Lab 2
Revisiting the Midwest
Introduction
In this lab, you’ll continue to hone your data science workflow and integrate what you learned so far in the course (data visualization) with what’s coming up (data wrangling).
Learning objectives
By the end of the lab, you will…
- Be able to create transform data using
dplyr
- Build on your mastery of data visualizations using
ggplot2
- Get more experience with data science workflow using R, RStudio, Git, and GitHub
- Further your reproducible authoring skills with Quarto
- Improve your familiarity with version control using Git and GitHub
Getting started
Step 1: Log in to RStudio
- Go to https://cmgr.oit.duke.edu/containers and log in with your Duke NetID and Password.
- Click
STA198-199
under My reservations to log into your container. You should now see the RStudio environment.
Step 2: Clone the repo & start a new RStudio project
Go to the course organization at github.com/sta199-s25 organization on GitHub. Click on the repo with the prefix lab-2. It contains the starter documents you need to complete the lab.
Click on the green CODE button and select Use SSH (this might already be selected by default; if it is, you’ll see the text Clone with SSH). Click on the clipboard icon to copy the repo URL.
In RStudio, go to File ➛ New Project ➛Version Control ➛ Git.
Copy and paste the URL of your assignment repo into the dialog box Repository URL. Again, please make sure to have SSH highlighted under Clone when you copy the address.

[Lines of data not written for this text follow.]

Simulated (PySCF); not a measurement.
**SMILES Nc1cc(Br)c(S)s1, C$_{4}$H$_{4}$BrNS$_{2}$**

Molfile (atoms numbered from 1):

Click Create Project, and the files from your GitHub repo will be displayed in the Files pane in RStudio.
Click lab-2.qmd to open the template Quarto file. This is where you will write up your code and narrative for the lab.
Step 3: Update the YAML
In lab-2.qmd
, update the author
field to your name, render your document, and examine the changes. Then, in the Git pane, click on Diff to view your changes, add a commit message (e.g., “Added author name”), and click Commit. Then, push the changes to your GitHub repository and, in your browser, confirm that these changes have indeed propagated to your repository.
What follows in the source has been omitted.